Oscar Wao

Wao or Wow. Hard to decipher in this case. What a character, what a story about everything but the character. Far from what you’d expect from a title like, “The Brief Wondrous Life of Oscar Wao.” I thought it’d be all about Oscar Wao. Surprise, surprise. I got a bit of insight half way through from a Q&A with Junot Diaz, that the story was really about his cornerstones- the crazy dominican women in his life- which kept him alive, or to an extent of “alive” through his brief life.

Few things that cannot be left unsaid:

1. What an incredible visual into the life of a Dominican American. My parents didn’t suffer nearly as much as Oscar’s in DR, but everything from the familial secrecy, pride, behaviors, the parenting, the contant need to escape your mothers’ firm firm grasp. Truly, so incredibly relative, I can’t describe it.

2. Hard to understand who’s narrating, for a while…at least half-way in. I won’t spoil it, but what a touching, emotional way to end the book, once you know who’s telling the story.

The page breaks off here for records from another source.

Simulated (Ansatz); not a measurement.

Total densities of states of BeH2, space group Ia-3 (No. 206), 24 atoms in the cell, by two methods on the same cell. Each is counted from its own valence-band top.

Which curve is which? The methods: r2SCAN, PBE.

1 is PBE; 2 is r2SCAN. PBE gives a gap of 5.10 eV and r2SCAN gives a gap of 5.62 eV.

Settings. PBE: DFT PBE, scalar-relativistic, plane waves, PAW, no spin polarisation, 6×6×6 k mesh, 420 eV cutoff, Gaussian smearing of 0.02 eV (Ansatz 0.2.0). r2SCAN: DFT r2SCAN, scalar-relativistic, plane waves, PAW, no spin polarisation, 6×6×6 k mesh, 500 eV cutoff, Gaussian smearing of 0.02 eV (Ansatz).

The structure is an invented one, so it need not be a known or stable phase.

3. Question the way you decide to treat Dominicans on your next vacation to ‘paradise’. Jesus have they suffered. I cannot imagine growing up during the Trujillato. Not a joke. Irrevocable torment for every family living during that dictatorship. Need a taste? Read this book.

4. Couldn’t read half the footnotes in the book- too much footnote-age going on, if you ask me. Not a bad thing…a lot of useful history to be read within them- I was just to into it to jump down to read every time.

5. Junot Diaz is an amazing writer. Contemporary and relatable. I’ve yet to read a book in which the voice is EXACTLY as I’d expected it to be. SO on point with the spanglish, the vocabulary and the slang.

6. The love between siblings= bond, unbreakable.

After everything, what IS of Oscar’s brief wondrous life? So much more than brief- a genius, a sensible calm, hopeless romantic. A book worm and avid writer with an imagination I wish I had a tenth of… wondrous is an understatement.

I’ll end this on a couple of points and the quote that broke me:

– Kudos Junot Diaz

– Reading his first book “Drown” next

– I’m proud to be Dominican

“He told them that what they were doing was wrong, that they were going to take a great love out of the world. Love was a rare thing, easily confused with a million other things, and if anybody knew this to be true it was him. He told them about ___ and the way he loved her and how much they had risked and that they’d started to dream the same dreams and the same words… it was only because of her love that he’d been able to do the thing that he had done, the thing that could no longer stop…”

“…because anything you can dream you can be.”